Solved: How does the volume size maxVolumeDataSizeMB apply...

yannK · ‎06-20-2017

I want to use Volumes in indexes.conf to limit the space used by my indexes.

On each index, I see 4 paths : homePath / coldPath / thawedPath / tstatsHomePath
the last one seems to be used for the accelerated datamodels or report accelerations.

How does this works ?

I noticed that they are several paths possible, and some of them (the summary) are already using volumes, that happen to point on the default $SPLUNK_DB path.
- Does a volume considers the other folders that not managed by splunk
- Does a volume considers the other folder in the same location if the use paths (instead of volumes) ?

yannK · ‎06-20-2017

After testing and researching confirm. Here are the conclusions :

Volumes definitions are logical. When measuring the volume size, splunk will only count the size of the indexes (coldPath, homePath, thawedPath or tstatsHomePath) that are defined using this volume.

example :

[volume:testvolumeA] 
path = /mount/disk 
maxVolumeDataSizeMB=500 

[index1] 
homePath = volume:testvolumeA/index1/db 
coldPath = volume:testvolumeA/index1/colddb 
thawedPath = volume:testvolumeA/index1/thaweddb 
tstatsHomePath = volume:_splunk_summaries/defaultdb/datamodel_summary

in this case index1 homePath, coldPath and thawedPath will be considered on the same logical volume.

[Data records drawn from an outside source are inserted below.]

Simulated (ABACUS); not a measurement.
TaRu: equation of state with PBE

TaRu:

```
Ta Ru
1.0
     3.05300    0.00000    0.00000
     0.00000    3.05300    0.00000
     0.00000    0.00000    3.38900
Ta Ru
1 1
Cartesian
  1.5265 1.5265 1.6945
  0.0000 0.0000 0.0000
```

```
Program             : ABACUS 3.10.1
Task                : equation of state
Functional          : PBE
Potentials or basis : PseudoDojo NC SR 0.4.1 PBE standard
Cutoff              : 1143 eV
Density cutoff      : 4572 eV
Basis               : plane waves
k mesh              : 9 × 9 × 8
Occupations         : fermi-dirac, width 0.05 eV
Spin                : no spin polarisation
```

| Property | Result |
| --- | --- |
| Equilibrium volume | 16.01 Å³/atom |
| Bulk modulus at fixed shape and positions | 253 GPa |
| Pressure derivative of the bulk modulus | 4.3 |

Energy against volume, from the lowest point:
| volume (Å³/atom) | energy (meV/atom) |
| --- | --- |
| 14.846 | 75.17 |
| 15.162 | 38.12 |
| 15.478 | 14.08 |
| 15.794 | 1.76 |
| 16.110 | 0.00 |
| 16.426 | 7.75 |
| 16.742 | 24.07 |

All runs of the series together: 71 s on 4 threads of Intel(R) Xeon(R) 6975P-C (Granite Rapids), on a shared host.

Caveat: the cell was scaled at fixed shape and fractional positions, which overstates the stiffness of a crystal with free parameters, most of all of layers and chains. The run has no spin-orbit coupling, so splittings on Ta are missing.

To enforce the possible volume size limit, only the previous indexes locations will be summed up, and when a bucket has to be frozen, it will be one of the buckets defined on this logical location.

Now the possible situation is when you have : several volumes that are pointing to the same path :

example :

[volume:testvolumeA] 
path = /mount/disk 
maxVolumeDataSizeMB=500 
[volume:testvolumeB] 
path = /mount/disk 
maxVolumeDataSizeMB=100 

[index1] 
homePath = volume:testvolumeA/index1/db 
coldPath = volume:testvolumeA/index1/colddb 
thawedPath = volume:testvolumeA/index1/thaweddb 
tstatsHomePath = volume:_splunk_summaries/defaultdb/datamodel_summary 

[index2] 
homePath = volume:testvolumeB/index2/db 
coldPath = volume:testvolumeB/index2/colddb 
thawedPath = volume:testvolumeB/index2/thaweddb 
tstatsHomePath = volume:_splunk_summaries/defaultdb/datamodel_summary

The 2 volumes testvolumeA and testvolumeB will be both monitored as 2 separate entities. and each of them will only measure the subfolders defined using the volume.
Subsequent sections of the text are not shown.